Saturday, June 20, 2009

When the Grace Escalator Breaks Down

It's been a tough week. The "Grace Escalator" on which I've been riding for the past several months came to a lurching, abrupt, bone-jarring halt as friend after friend after friend was slammed with life-altering blows. (Some of you are reading this blog and I don't want to betray your privacy, but I want you to know that it sucks when people I love are hurting.)

At the same time I was hearing painful news, we were heavy into Vacation Bible School and I was responsible for planning the neighborhood outreach/service bash that capped off the week's teaching lessons on serving like Christ. I had alot of anxiety about how this would be received by the church and by the community. (Last year's water party was a huge success. In comparison, I worried: what if the free car wash and free garage sale bombed; what if nobody came from the neighborhood; what if nobody brought items for the garage sale; what if people only brought their junk instead of "good stuff" to give away; and... well, you get the idea how my mind was working.)

And what does a food addict do when they are stressed?


If you answered, "EAT, OF COURSE, DUMMY.", you would be absolutely correct, generally speaking. And that would have once been my primary means of solace for heartache and for anxiety. Instead I did three things:

1) I said the Serenity Prayer ALOT. (I let go of my codependent need to "fix" things for my friends, but also recognized ways I can serve them better.)
2) I went to my Happy Place with Jesus. (In my mind's eye, we go to a lovely mountain stream and play in the water. Then, after a delicious picnic lunch, I stretch out on a large, flat, soft, moss-covered rock and take a refreshing nap.) It's amazing how five minutes with Jesus like this in my imagination revives my emotions, spirit and body.
3) I exercised like a fiend. A total of about 9 1/2 hours in the past week. (2 1/2 hours in one sitting.) My Nustep machine is a superb device for sucking the stress from my body.

And I'm happy to say that the in the midst of difficult circumstances, I prevailed against using food for emotional soothing. (Had I ever resisted that in my entire life before this week?!) I stayed healthy and focused.

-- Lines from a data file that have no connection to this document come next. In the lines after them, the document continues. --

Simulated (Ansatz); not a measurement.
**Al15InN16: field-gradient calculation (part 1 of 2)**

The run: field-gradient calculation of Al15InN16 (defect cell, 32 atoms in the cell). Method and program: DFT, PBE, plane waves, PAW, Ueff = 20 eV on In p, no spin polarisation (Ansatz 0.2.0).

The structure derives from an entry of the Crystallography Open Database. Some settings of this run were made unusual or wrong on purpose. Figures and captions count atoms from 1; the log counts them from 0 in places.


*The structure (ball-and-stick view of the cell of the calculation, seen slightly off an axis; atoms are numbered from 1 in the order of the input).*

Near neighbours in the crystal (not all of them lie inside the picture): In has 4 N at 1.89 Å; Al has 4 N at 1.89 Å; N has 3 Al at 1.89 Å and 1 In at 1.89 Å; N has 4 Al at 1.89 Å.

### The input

And today, I can see clearly that the "Grace Escalator" wasn't broken. Rather, I think God pushed the stop button so I would have the experience of climbing some steps using my faith muscles. They got stretched this week, but, boy oh boy, do they ever feel good and limber and strong. And ready for opportunities to grow stronger.

1 comment:

  1. That is awesome Lynna! I too had some chances to make some good choices. It wasn't a huge deal but it was so nice to make the right choice and experience His peace instead of guilt and shame. Hugs to you!